Programming Assignment 9: Zipf’s Law

Initial Due Date: 2024-11-21 8:00AM
Final Due Date: 2024-12-09 4:15PM

Note: This assignment is an individual assignment.

Background

George Kingsley Zipf was a linguist who noticed an interesting phenomenon regarding the frequencies of words in a corpus (collection of documents). For almost any corpus the frequency of the occurrence of a word (i.e., how many times it occurs) is inversely proportional to the word’s frequency rank in the corpus, i.e.

\[\text{word frequency} \propto \frac{1}{\text{word rank}}\]

For example, the most frequent word (rank of 1) generally occurs twice as many times as the second most frequent word (rank of 2), etc.

This phenomenon tends to show up not only in text data, but in a variety of naturally occurring data ranging from search engines queries to connections in social networks. This phenomenon is so predominant that is has been coined Zipf’s law.

Zipf’s law is most easily observed by plotting the data on a log-log plot. In this form we would expect a linear relationship of the form:

\[\log{(\text{word frequency})} \propto -s\log{(\text{word rank})}\]

where s is a constant that depends on the language, but we should expect to be approximately 1. In this assignment we will write a program to generate a log-log plot for a text corpus, like shown below for the Grimm’s fairytale “Hansel and Gretel”.

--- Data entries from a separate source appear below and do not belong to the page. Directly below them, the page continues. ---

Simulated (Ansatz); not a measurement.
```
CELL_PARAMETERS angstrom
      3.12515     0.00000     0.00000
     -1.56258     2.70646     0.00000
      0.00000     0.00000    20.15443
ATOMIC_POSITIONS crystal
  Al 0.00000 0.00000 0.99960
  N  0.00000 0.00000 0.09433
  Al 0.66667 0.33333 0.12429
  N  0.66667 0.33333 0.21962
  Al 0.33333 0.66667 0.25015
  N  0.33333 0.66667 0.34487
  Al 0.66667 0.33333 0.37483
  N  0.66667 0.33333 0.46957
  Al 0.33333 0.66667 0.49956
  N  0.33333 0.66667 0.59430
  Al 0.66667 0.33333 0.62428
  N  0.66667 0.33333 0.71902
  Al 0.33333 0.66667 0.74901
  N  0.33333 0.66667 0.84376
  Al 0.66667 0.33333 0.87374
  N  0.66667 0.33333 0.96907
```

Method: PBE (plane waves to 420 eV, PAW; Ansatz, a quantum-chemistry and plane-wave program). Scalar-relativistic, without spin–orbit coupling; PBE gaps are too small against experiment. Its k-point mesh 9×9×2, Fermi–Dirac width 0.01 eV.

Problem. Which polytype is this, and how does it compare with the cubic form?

Plot of count vs. rank for Hansel and Gretel

Specification

For this assignment, you will be writing a program that reads text data from a file and generates the following:

A plot like that shown above, that is a log-log plot of word count versus word rank.
A printed list (i.e., printed using print) of up to the 10 most frequent words in the file in descending order of frequency along with each word’s count in the file. The word and its count should be separated by a tab ("\t").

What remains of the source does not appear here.